Miscellaneous announcements: Guest Lectures, Test, Fun

We’ll have two guest lectures from PSU Grad student, military historian and WWII reenactor Dustin Strong: “Napoleon and his Wars” on October 9 and “WWII” on November 16. Mr. Strong’s lectures, like my own, are required, and I will expect to see his presentation reflected in your test answers and essays where appropriate. Mr. Strong has also announced two WWII reenactments open to the public as extra credit opportunities: Sept. 26-27 at Bristow Jones Memorial Airport (Bristow, OK) and Nov. 7 at Forest Park (Ottawa, KS). For the extra credit, include in your summary/reaction paper a description of the battle, and those of you doing WWII topics for your book review are strongly encouraged to talk to members of one of the units, as they are usually very well-informed on the equipment and history of the units they portray.

My apologies to the 2pm section for missing Monday: I have put the lecture outline online, so that anyone who missed class due to the weather or illness can review it. Those of you were there for the 11am class are welcome to look at it as well, obviously.

Regarding the Test on Monday, covering chapters 15 through 20, inclusive, and the lectures, the format will be very much like the pop quizzes: I will choose four or five (or six) terms from each chapter — the terms in the “Key Terms” lists, of course — to put on the test. From those, you will pick twelve (12) to answer: at least one from each of the six chapters, and the rest from any of the remaining terms. I will supply the test and paper; you bring something to write with and everything you can remember about the last month’s readings and lectures.

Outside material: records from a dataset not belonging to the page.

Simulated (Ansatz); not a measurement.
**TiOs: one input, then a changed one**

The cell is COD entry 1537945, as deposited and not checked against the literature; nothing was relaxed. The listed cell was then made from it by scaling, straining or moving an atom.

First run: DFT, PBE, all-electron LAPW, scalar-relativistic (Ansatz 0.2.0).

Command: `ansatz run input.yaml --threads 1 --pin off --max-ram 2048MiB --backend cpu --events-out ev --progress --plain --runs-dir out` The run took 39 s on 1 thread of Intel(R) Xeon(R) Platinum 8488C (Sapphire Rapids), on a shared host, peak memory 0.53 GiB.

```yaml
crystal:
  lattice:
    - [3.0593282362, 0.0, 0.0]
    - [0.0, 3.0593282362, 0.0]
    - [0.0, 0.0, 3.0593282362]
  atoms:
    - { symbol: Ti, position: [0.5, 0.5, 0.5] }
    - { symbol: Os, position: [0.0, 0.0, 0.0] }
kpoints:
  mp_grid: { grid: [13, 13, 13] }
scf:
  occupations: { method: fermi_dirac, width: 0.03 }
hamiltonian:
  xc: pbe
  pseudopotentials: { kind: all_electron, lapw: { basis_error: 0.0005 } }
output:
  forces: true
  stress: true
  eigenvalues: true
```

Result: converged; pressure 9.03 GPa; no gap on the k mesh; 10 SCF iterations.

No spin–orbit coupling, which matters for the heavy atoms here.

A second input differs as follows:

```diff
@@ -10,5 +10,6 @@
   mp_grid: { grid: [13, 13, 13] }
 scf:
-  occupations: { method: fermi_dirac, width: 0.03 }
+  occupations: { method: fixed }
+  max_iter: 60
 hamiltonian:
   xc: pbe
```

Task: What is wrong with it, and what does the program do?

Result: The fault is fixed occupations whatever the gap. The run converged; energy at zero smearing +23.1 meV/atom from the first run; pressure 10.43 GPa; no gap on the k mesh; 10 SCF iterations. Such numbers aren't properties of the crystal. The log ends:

Finally, for fun, here’s pre-Revolutionary satires on French aristocratic hairstyles, including a recreation of the Battle of Bunker Hill [mildly adult content]. The one that made me laugh was the one with the hairdresser using a nautical navigational tool — the sextant — to arrange the hairstyle.

Pop Quiz Grading

As I said previously, I grade ID questions on the familiar 4-point scale, with half-points. I give some credit for incorrect identifications — when you identify the wrong thing — if you actually identify that thing reasonably well. Your pop quiz grades for the semester will be handled much like the tests: I total up everyone’s scores and take the highest as 100%.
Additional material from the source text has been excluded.